Iran Denounces New US Bans on Cuba

Iranian foreign ministry spokesman has slammed Washington for imposition of new bans and restrictions on Cuba.

“The Islamic Republic of Iran rejects the new [US] restrictions against Cuba, and does believe that the world experience has proven sanctions are ineffective as a tool to exert pressure on independent nations in order to undermine their determination,” Iran’s Foreign Ministry Spokesman Bahram Qassemi said.

In a Farsi interview with IRNA, he said Washington has a dark record of imposing such sanctions on independent peoples.

“The Cuban people’s resistance and resolve over the past five decades have rendered ineffective all policies and measures adopted by the US to bully as well as impose sanctions and exert pressure on this country,” the spokesman said.

He said it is surprising that American politicians have not yet learned a lesson from past experience and continue to pursue their futile, wrong and useless policies and insist on ignoring the independence of nations, showing off their policy of bullying to the international community more than ever.

Qassemi condemned and expressed regret over Washington’s move against Cuba, and added Iran follows a policy of backing independent nations around the world.

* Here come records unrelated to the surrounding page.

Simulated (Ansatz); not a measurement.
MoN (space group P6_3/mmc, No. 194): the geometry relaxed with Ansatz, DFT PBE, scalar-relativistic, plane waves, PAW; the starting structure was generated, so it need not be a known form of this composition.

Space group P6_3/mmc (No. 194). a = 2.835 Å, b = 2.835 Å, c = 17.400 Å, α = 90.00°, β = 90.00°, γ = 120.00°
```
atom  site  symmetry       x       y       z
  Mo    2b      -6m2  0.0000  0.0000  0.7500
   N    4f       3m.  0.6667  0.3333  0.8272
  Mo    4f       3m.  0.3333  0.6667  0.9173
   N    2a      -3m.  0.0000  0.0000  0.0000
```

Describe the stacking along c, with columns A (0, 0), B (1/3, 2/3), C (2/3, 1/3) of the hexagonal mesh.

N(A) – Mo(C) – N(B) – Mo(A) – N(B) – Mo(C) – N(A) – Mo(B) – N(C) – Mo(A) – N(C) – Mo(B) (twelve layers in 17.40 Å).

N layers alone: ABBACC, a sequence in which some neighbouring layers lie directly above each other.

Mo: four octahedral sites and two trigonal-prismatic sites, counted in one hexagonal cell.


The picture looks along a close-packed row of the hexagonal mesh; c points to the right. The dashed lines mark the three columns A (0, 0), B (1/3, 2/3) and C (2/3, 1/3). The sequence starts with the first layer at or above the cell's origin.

US President Donald Trump on Friday that the US would impose new limits on US travelers to Cuba and ban any payments to the military-linked conglomerate that controls much of the island’s tourism industry.

He said the US would consider lifting those and other restrictions only after Cuba returned fugitives and made a series of other internal changes including freeing political prisoners, allowing freedom of assembly and holding free elections.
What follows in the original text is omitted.